Jump to content

Human Readable Vrs Machine Data


Recommended Posts

In the context of a large application that will be maintained/added on to for years, what is the best choice for data communication?

For the purposes of this discussion, we are talking about using TCP to communicate between two LV applications. Each application will be updated separately. The server side will ALWAYS be up to date with the latest transmission/receiving types, the clients may be out of date at any given time, but newer transmission types will not be used on legacy clients.

Would it be better to:

Use a messaging system relying on a typedef'ed enum with variant data. (Flattened String to Variant, Variant to flattened string used for message formation/conversion.) each message has an associated typdef for variant conversion.

OR

Use a messaging system relying on a typedef'ed enum with a human readable string following the bin data of the enum. Each message has its own typedef and a string formation VI as well as a custom string parser to data.

Additionally, LVCLASSES cannot be used, so don't go there.

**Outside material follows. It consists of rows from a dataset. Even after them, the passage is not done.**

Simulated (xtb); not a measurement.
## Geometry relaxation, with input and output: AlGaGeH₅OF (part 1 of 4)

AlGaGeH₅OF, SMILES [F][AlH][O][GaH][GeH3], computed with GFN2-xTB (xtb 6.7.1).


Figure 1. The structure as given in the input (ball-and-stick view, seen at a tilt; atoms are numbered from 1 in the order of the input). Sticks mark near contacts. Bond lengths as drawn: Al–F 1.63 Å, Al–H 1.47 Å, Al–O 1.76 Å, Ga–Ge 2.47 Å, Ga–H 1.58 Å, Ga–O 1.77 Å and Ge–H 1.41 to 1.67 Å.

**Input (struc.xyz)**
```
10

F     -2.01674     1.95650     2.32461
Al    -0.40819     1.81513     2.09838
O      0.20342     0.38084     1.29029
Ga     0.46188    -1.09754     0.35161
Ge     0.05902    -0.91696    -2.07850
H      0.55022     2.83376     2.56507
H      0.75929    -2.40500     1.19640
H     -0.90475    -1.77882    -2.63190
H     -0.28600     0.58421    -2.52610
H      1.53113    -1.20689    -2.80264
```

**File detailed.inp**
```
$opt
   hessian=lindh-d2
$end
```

Would love to hear some takes including your perceived benefits/drawbacks to each system.

Link to comment

In the context of a large application that will be maintained/added on to for years, what is the best choice for data communication?

For the purposes of this discussion, we are talking about using TCP to communicate between two LV applications. Each application will be updated separately. The server side will ALWAYS be up to date with the latest transmission/receiving types, the clients may be out of date at any given time, but newer transmission types will not be used on legacy clients.

Would it be better to:

Use a messaging system relying on a typedef'ed enum with variant data. (Flattened String to Variant, Variant to flattened string used for message formation/conversion.) each message has an associated typdef for variant conversion.

OR

Use a messaging system relying on a typedef'ed enum with a human readable string following the bin data of the enum. Each message has its own typedef and a string formation VI as well as a custom string parser to data.

Additionally, LVCLASSES cannot be used, so don't go there.

Would love to hear some takes including your perceived benefits/drawbacks to each system.

Why not take a leason from the 7-Layer model and look at how packets are transfered specifically, design a generic envelope that you can pack any type of data into adn ID the type of packet. So something like

32 bits message type

32 bits length of the data

The first value will tell you what language is being used, and the length tells you how big the data is.

A quick check of th first value will tell your software if it can handle the protocol. if it can then look at the data.

Just my quick 2 cents,

Ben

Link to comment

Unless message speed is absolutely critical (and maybe not even then, given the speed of modern computers) or you need to obscure the data, I'd go with a human-readable format. There's a reason most of the major internet protocols are human-readable (HTTP and SMTP come to mind) - the communication is easy to debug, log and capture, and you can write clients in any programming language without worrying about how that platform interprets data internally.

Link to comment

Why not take a leason from the 7-Layer model and look at how packets are transfered specifically, design a generic envelope that you can pack any type of data into adn ID the type of packet. So something like

32 bits message type

32 bits length of the data

The first value will tell you what language is being used, and the length tells you how big the data is.

A quick check of th first value will tell your software if it can handle the protocol. if it can then look at the data.

Just my quick 2 cents,

Ben

thats what the variant model is doing exactly. the data is always the flattened string and it is always prepended by the type string (which itself is prepended by type string length)

Link to comment

In the context of a large application that will be maintained/added on to for years, what is the best choice for data communication?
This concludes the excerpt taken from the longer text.